MAYA MENEZES: I think we actually need to invest in organizers who are fighting this idea that migrants and refugees are seen as dangerous in our society. It’s a very, very frightening common theme that we’re seeing across the COP and that we’re seeing at home, this language that has allowed people—I guess, actually, a story is, when we found out about the caging of migrant children and the removal from their families in the U.S., there was of course international days of action, where people occupied outside of U.S. consulates calling for this to end. When I was going through the crowd afterwards—I spoke at that rally, and I was going through the crowd later talking to parents who were there with their children, who were saying—you know, I said, “Why are you here? What draws you here? We know these children are being traumatized. They’re being treated so inhumanely. And we need an end to detentions, and we need an end to deportations.” And many family members who were there said, “Well, I don’t actually believe that people shouldn’t be imprisoned. I just think families should be in jail together.” And that’s a very scary thing. It’s a very scary thing to be faced with.
So, what we’re trying to organize on the ground against is actually a rejection that some people are deserving of basic dignity and rights, and some are not. In the global climate crisis, we understand that most of the world either will be turned into a desert or will be uninhabitable, due to temperature, storm changes. We need to make sure that a climate plan that talks about decreasing emissions also has an open conversation that the borders must be open and people must have clear avenues to status and citizenship and safety in wherever they want to move to.
AMY GOODMAN: Can you quickly talk about the Canadian role right here at the U.N. talks? One of your representatives, her event was just disrupted.
MAYA MENEZES: Yes, definitely. Well, Canada has an interesting role. We are touted as a very progressive government, and at the same time we push some of the harshest refugee and migrant laws out there. Right now we’re talking about—there was an event, of course, that we heard about between, I think it was, Claire Perry, and Catherine McKenna was on that panel, as well.
AMY GOODMAN: And explain who they are.
MAYA MENEZES: Claire Perry, I believe, is the U.K. environment minister. Catherine McKenna is the Canadian minister of environment and climate change. And it was a conversation about getting off coal, which is all fine and great, but the Canadian government right now—80 percent of oil and gas emissions, largely coming out of the tar sands, are going to be exempt from the federal carbon pricing plan, which is outrageous. That’s a complete oxymoron to say that we care about the climate and reducing emissions, but then exempting 80 percent of oil and gas from that carbon pricing plan. And so the role of Canada is interesting in that regard. But we’re here to basically call out domestic policies that are completely out of sync with what Canada says on the international stage, from migration and refugee issues to carbon emissions plans that don’t hold polluters accountable at all.
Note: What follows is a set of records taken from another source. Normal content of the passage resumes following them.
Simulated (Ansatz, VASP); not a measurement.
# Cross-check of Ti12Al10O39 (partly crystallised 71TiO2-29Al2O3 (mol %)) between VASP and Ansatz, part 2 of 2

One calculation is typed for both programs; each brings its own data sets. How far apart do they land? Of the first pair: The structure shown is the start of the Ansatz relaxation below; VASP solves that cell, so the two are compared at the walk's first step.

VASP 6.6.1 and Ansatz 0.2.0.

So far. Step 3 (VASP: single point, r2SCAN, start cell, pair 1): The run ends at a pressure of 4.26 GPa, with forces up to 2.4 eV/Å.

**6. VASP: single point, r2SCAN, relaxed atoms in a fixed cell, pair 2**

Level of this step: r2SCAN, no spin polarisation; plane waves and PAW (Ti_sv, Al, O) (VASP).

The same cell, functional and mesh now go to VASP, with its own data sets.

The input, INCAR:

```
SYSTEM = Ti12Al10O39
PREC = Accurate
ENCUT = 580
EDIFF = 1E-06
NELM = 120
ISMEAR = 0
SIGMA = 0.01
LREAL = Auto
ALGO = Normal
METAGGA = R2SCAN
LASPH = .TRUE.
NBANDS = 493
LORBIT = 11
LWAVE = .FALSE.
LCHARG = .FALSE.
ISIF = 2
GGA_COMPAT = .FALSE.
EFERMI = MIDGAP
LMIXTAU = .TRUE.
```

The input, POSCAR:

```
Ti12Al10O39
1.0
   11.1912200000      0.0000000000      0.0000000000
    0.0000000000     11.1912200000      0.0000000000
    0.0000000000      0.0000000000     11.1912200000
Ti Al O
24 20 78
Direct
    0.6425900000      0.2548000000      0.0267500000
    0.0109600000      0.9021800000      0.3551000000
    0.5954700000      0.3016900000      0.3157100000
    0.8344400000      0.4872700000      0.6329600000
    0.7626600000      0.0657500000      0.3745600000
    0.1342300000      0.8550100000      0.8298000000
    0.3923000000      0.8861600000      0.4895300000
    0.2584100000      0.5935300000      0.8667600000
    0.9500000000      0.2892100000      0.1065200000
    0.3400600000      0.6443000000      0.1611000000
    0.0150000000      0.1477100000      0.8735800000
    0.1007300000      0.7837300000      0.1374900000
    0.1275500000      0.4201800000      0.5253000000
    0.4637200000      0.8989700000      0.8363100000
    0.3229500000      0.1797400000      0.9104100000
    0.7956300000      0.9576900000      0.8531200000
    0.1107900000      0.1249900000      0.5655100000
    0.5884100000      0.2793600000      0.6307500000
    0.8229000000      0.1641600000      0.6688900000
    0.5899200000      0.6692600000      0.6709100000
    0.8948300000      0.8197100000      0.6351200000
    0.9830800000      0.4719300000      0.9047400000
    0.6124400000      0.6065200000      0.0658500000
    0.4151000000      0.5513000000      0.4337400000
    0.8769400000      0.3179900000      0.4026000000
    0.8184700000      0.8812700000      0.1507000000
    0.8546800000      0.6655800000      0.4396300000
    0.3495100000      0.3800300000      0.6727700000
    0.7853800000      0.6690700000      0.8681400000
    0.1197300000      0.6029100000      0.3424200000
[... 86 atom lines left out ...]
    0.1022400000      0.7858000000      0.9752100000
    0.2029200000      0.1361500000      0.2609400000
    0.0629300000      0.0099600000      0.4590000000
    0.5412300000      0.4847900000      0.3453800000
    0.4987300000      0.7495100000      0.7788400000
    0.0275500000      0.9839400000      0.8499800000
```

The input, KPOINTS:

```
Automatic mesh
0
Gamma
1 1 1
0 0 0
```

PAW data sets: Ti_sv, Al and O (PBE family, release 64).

AMY GOODMAN: The United Nations formally recognized climate migration for the first time this week, with more than 160 nations agreeing to the United Nations Global Compact for Safe, Orderly and Regular Migration at a meeting in Marrakech, Morocco. The compact asks nations to, quote, “provide basic services for migrants, whether they enter a country legally or illegally,” and “facilitate access to procedures for family reunification for migrants at all skill levels” and “establish mechanisms for the portability of social security entitlements,” unquote. The United States did not sign on to the agreement. In a statement, the U.S. State Department said, “The United States proclaims and reaffirms its belief that decisions about how to secure its borders, and whom to admit for legal residency or to grant citizenship, are among the most important sovereign decisions a State can make, and are not subject to negotiation.” Maya, your thoughts?
MAYA MENEZES: I think something that really bothers me about all of this language is, when countries—and, of course, the context for me being Canada—when countries like us sign on to these agreements, I think that’s fantastic in a lot of different ways, but also we have domestic policies that completely fly in the face of it. In Canada, for example, with the Safe Third Country Agreement, we know that people who are applying for asylum in the migrant caravan, many of whom have come from Central and South America, are on the move not because of tsunamis, but because of war and destabilization. We know that Canada supported the coup in Honduras in 2009 in order to continue Canadian mining practices and to expand their reach. We know that the many Hondurans that are in the migrant caravan, who have applied for asylum in the United States, are not going to be able to apply for asylum in Canada because of the Safe Third Country Agreement. This is war and mining profiteering that Canada is championing in Central and South America. And then, of course, when these people are on the move because of political destabilization, we deny them at the border. And this is a climate issue. And it’s not taken up in these documents the way that it should be, and it’s not taken up by the Canadian government the way they need to be accountable for it.
AMY GOODMAN: Well, I want to thank you so much for being with us, Maya Menezes, Canadian climate activist, member of the Canadian Youth Delegation here at the U.N. climate talks, senior manager of development at climate justice organization The Leap, also a migrant rights organizer with No One Is Illegal.